Imagine that Henry Higgins was a Black artist living in a Harlem tenement in 1964, and that he took Eliza Dolittle on as a project not to make her a proper lady, but rather to capture everything that made him look down on her, for posterity. Now picture this young woman turning the tables, as Eliza did on Henry, but with an even greater impact, so that she essentially became the artist’s teacher, imparting both wisdom and humility.
I’m not sure if Alice Childress had “Pygmalion” in mind when she wrote “Wine in the Wilderness,” the 1969 play that evokes (for me) this premise, but Childress certainly shared Shaw’s abiding interest in what we now call social justice — though of course, the time in which she lived and her personal circumstances led her to channel it in a different context.

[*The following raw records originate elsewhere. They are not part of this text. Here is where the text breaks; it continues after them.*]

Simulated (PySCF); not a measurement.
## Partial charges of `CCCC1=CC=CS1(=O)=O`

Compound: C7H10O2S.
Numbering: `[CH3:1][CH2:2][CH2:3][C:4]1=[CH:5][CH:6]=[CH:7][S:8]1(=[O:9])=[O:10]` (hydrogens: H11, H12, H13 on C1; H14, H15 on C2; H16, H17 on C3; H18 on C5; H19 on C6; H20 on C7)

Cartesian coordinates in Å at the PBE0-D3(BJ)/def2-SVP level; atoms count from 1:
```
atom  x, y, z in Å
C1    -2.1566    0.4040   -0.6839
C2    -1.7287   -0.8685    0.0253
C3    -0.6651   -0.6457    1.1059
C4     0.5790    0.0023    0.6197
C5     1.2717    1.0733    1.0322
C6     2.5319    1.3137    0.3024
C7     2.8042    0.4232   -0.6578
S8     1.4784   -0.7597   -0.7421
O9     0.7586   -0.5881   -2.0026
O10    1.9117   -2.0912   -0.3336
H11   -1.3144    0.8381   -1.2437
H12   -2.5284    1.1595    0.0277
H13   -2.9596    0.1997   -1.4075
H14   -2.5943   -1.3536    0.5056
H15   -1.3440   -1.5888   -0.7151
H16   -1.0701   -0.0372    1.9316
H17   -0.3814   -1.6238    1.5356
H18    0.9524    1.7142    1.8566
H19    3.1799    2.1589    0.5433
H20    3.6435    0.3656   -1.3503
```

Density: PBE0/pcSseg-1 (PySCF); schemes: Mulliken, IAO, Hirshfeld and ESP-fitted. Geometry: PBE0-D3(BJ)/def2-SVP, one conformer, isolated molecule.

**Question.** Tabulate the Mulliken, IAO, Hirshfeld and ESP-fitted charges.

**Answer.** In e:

A novelist as well as a playwright — her best-known work is probably the young-adult book “A Hero Ain’t Nothin’ But a Sandwich,” which she later adapted for a film — Childress began her career as an actress. Yet as a light-skinned Black woman she was, by various accounts, frustrated by the limited number of roles available to her and, as the program notes for a new revival of “Wine” put it, by the lack of “stories on stage that reflected her world and the questions that her community was facing every day.”
So Childress began crafting such stories and characters herself — among the latter Tomorrow Marie, the formidable and delightful heroine of “Wine,” who has returned in all her glory in this smashing off-Broadway production, directed by Broadway veteran LaChanze.

A Tony Award-winning actress and singer who has in recent years also turned to producing, with great success — her credits include three Tony-winning productions, as well as two of this season’s most entertaining Broadway shows, “Purpose” and “Buena Vista Social Club” — LaChanze played one of Childress’s other fierce, resilient women in a 2021 production of “Trouble in Mind.”
For “Wine,” she has recruited a flawless ensemble, including Olivia Washington, whose father, Denzel — perhaps you’ve heard of him — is currently uptown playing Othello. Ms. Washington is cast here as Tomorrow, introduced as Tommy, a factory worker who is lured by friends of the aforementioned artist, Bill, to his modest home studio, captured in its cramped splendor in Arnulfo Maldonado’s typically evocative set.
As Harlem quakes from a riot that shook the neighborhood that summer, after a police officer killed a Black teenager, Bill is trying to finish his latest project. Titled “Wine in the Wilderness,” like the play, it’s a series of paintings — a “triptych,” Bill calls it — intended to capture Black womanhood in three distinct forms.
Two of the canvases, already completed, showcase an innocent child and a majestic, goddess-like creature whom Bill identifies as “Mother Africa, regal. … This Abyssinian maiden is paradise … perfect black womanhood.” The third painting will be this maiden’s opposite, representing “what the society has made out of our women.” Bill describes her as ignorant, unfeminine, coarse, rude, and vulgar: “There’s no hope for her.”
When Bill’s buddy, Sonny-man, and his wife, Cynthia, meet Tommy among the rioters, they’re sure they’ve found the perfect model for this lost soul. And when Tommy bounds into Bill’s pad, wearing a tacky wig and an outdated, mismatched sweater and skirt (courtesy of Dede Ayite, whose costumes are period-perfect), she certainly looks like someone who would inspire the disdain of educated, self-consciously progressive folks like Cynthia and Sonny-man — she’s a social worker, he’s a writer — during that era, or ours, for that matter.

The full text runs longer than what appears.